Ukraine at War: Visiting ‘Flying Trajectories’ exhibition in Kyiv

Ukrainian Chandelier

“House of Culture” by Ukrainian artist Zhanna Kadyrova is pictured.

“Attention! Attention! An air raid alert has been announced in the city! Please proceed to the nearest shelter!” We heard as we entered the PinchukArtCentre exhibition hall in Kyiv. In the middle of the room, there was an installation by contemporary Ukrainian artist Zhanna Kadyrova. The piece was a part of the “Flying Trajectories” exhibition which features numerous pieces about the invasion of Ukraine. Confused, we contemplated whether the announcement was a part of the art piece. The anxiety-provoking recording could easily be an audio component of a map of Ukraine made from broken, fractured brick with the occupied regions crushed to the floor.
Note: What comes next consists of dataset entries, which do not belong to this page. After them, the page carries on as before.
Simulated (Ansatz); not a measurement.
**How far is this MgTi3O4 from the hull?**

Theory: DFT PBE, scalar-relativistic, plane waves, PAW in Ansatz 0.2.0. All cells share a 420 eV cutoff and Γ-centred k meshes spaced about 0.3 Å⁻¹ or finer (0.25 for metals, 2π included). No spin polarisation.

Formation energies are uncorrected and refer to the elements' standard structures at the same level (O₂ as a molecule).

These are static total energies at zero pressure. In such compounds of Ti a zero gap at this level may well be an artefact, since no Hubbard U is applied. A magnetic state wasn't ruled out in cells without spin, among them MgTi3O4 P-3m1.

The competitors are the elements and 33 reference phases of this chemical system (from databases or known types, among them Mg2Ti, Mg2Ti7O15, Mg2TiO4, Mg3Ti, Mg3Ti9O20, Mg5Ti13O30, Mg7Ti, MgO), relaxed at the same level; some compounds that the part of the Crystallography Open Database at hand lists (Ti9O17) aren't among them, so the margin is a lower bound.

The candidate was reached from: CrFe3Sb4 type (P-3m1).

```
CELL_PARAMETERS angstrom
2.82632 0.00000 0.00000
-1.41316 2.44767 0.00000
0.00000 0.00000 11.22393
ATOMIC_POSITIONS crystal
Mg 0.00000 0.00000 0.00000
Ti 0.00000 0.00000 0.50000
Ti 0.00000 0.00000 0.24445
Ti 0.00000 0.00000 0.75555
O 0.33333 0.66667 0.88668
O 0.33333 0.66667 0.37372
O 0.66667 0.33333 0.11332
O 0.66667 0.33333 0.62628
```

Artem and I checked our phones and realized that the air raid was indeed announced in Kyiv — we had to leave the gallery immediately. As with all public spaces, it temporarily closes whenever there is a risk of Russian attack by missile or drone. A few days later we returned to obtain a better sense of the exhibition and had the luck of being able to explore it without such a frightening interruption. Zhanna Kadyrova is among the few Ukrainian artists whose war-themed work effectively speaks to international audiences while remaining relatable and moving to Ukrainians. Many of her recent pieces have put Russia’s war in Ukraine into perspective and served as a reminder of the proximity of the conflict.

For example, a series of videos titled “Russian Rocket” features a missile, the kind that is used by Russians in deadly attacks in Ukraine, flying over the landscapes of peaceful countries. In the piece, the rocket is just a sticker put by Kadyrova on a window of a train or bus, yet it successfully conveys the feelings of fear and absurdity — how can such a violent conflict be happening in 21st-century Europe? As explained on the gallery website, she “brought the feeling of danger and imagination of danger with her to every country that hosted her.” Within the “Flying Trajectories” exhibition, the piece was also turned into a creative way to both raise donations and empathy for the Ukrainian plight, as the visitors could purchase the stickers of the same Russian rocket with 100% of the proceeds being donated to the Angels of Kyiv fund for the needs of the Ukrainian army.

My favorite part of the exhibit was the “House of Culture” installation, a steel barn pockmarked by enemy bullets, which houses an intricate chandelier. Its light shines through the bullet holes, softly illuminating the hall. Prior to the full-scale Russian invasion, the chandelier belonged to a cultural center in Beryslav, a region that was occupied by Russia and still endures heavy Russian shelling to this day. The installation serves as another piece of evidence of Russia’s attempts to erase Ukrainian culture. Directly after the barn, we saw a wall-sized list of cultural objects that have suffered from Russian aggression.

In my own art practice, I often turn to the topic of the war in my home country, as visual art is one of the most effective tools for bringing attention to any kind of issue. To understand or dive deeper into the historical and cultural context of another country, we should explore the work of its artists. This is particularly important for countries such as Ukraine, whose art is under siege.